1. Auflage/1st edition 2006, XVI,
180 Seiten/pages, € 64,00. ISBN
3-86628-074-2
In recent years, the demand for efficient and reliable communication networks has greatly increased. To
satisfy this need, powerful error correcting
codes were introduced. The (iterative) algorithms used for decoding such modern codes are computationally very demanding
and need great computing power to deliver real-time results. Mobile
users, however, demand low-power electronics; the combination of both demands
led to an increased interest in analog communication
circuits, e.g., in analog decoders for error correcting codes.

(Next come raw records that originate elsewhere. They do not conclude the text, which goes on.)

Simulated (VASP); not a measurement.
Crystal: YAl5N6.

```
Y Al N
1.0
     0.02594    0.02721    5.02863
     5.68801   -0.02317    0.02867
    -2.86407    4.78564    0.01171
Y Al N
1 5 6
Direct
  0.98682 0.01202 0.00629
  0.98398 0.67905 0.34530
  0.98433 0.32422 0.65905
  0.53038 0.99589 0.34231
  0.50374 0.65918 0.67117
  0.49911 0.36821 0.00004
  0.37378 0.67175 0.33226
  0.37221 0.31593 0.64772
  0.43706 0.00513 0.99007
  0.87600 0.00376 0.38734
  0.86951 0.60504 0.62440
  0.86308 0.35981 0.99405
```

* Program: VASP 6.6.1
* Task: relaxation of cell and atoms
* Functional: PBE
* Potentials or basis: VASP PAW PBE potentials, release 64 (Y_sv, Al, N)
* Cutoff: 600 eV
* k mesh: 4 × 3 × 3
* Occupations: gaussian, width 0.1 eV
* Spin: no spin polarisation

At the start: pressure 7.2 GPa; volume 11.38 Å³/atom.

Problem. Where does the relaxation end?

An analog decoder can be understood as a
code-representing (factor) graph mapped on analog silicon, whereas the decoding algorithm (e.g., the
sum-product algorithm) corresponds to the settling behavior
of the analog circuit. The performance gain of analog decoders compared to digital
implementations in terms of speed or power-consumption is believed
to be at least a factor of 100.
The first part of this thesis discusses various implementations of such analog decoders:
Hamming decoders built out of two generations of discrete softgates, an integrated Hamming decoder and an integrated
Reed Muller decoder are presented. An extensive collection of measured
error-rate curves of all decoders under various operating conditions prove
their full functionality and demonstrate their behavior under transistor mismatch.
Furthermore, a novel circuit to compute the soft symbols for a PAM or QAM signal is presented. This simple transistor
network blends in nicely with analog decoders—its outputs are currents proportional to
the symbol- likelihoods.
Digital data processing is pervasive, and the need for fast, high resolution
and low-power analog-to-digital and digital-to-analog
converters persistent. Highly accurate converters usually require
large element to achieve the desired minimal mismatch; large elements however demand high currents for high speed. This
trade-off can be circumvented by using small-sized, yet imprecise, elements and
then adding digital post- correction circuitry.
The second part of the thesis is devoted to converters with minimal sized
elements. It can be shown, that the effective resolution of a
digitally-corrected analog-to-digital converter only
weakly depends on the comparator mismatch. This was confirmed by measurements
on an integrated flash analog-to-digital converter
containing 256 low- precision comparators and achieving an effective resolution
of nearly 7 bits. A similar statement holds for current-steering digital-to-analog converters with almost minimal-sized current
sources: for a converter containing 12 low-precision current sources and
digital post-correction, a effective resolution of more than 10 bits was
achieved—virtually irrespective of the mismatch.
Keywords: Factor graphs,
message-passing algorithms, sum-product algorithm, analog
non-linear transistor circuits, translinear circuits,
soft symbol detection, digital data transmission, analog-to-digital
converter, digital-to-analog converter, imprecise
elements.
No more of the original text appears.